It's funny, I was just thinking today about starting a piece about the place of politics in poetry and the arts after the end of the Bush era... it seems to me that despite Obama's election, there are still deep-seated structural problems revolving around consumerism, commodification, media control, state violence (police brutality and corruption is still a huge issue and people talk about domestic advances in racial politics while ignoring the blight that is the African continent, still languishing in post-colonial malaise)...these are problems that are so deeply systemic they won't be addressed by a new president or foreign policy initiative. Now is not the time for progressives to rest on the laurels but to step up and challenge Obama to live up to the ideals people believed he embodies...without the power of labor and the demonstrable political muscle of the American working class, Roosevelt could've structured the New Deal in any number of ways, but instead it became the paragon of progressive social programs which people hope Obama can create/re-invigorate.
 
Alas...an honest report here. Hello again to Andy and to the flarfists in the world who have in my estimation set alot of new things free and have opened up new dialogues with the dimensions language deals with.

I was reading Nada Gordon yesterday and watching her performances on YouTube...now there's a gal who when I read her, I fail to get to the kernel of her art. When we watch and listen to her voiceover of a Japanese news program..well..it's another story and her concept of miscommunication is a very real one to me.

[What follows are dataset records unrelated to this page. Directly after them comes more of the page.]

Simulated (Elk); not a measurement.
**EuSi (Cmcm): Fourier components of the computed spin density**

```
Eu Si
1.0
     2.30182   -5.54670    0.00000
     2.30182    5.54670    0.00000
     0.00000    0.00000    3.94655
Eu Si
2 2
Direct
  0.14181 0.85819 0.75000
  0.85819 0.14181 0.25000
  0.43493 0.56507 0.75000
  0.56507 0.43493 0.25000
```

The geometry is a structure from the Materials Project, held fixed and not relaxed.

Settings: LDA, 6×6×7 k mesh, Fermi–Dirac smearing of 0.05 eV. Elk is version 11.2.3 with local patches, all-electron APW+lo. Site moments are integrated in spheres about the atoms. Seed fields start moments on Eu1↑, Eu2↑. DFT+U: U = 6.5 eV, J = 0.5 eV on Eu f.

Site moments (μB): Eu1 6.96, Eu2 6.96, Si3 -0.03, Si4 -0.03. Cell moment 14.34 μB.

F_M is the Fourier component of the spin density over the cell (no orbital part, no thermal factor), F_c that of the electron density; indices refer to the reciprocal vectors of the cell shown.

As far as the slip slidin' away of this generation or empire as Ron has referred to it...well. Yes, things do do that and here we are in the thick of an avalanche.

I've been in that avalanche for longer than most....the first moments I knew things were not well was during the coctail parties held at the US embassy in Riyadh. While amongst the diplomats and strangers...there was the sound of tinkling glasses...making toasts and business deals. I knew the sound instinctually and the portents of its arrival.

I must say however...few of you heard that sound until it became so loud that it broke down a few buildings.

When I finally ended up in Times Square two months before that chaotic episode....well. I couldn't enter the darn place...it felt to me incredibly evil and I ran away from it. My family thought I was completely nuts. The epicenter of commerce and Time itself...the illusion of it anyway...was the fountain of light emanating all sorts of earthbound majic.

Materialism. Capitalism or rather, the capitalization of one person over another and one nation over another.

We as poets are much better off if we PAY ATTENTION.

And no..this isn't the Chinese century. This century is much bigger than China. I hesitate to designate a nation here that will lead while others follow because most here wouldn't understand the nature of that State of Being and perhaps...where we are now is in the State of Becoming. The problem with the assumption of introducing such a century and relocating it to China..well. What about cleaning up the mess right here before packing one's bags?

I will say this however...it isn't up to humankind to decide. It isn't arbitrary nor is it unfair.

I would like to direct anyone who likes to sign off on the poem Our Babies Are Good Enough and you know where to find that. Since Ron mentioned the Babies...well yes.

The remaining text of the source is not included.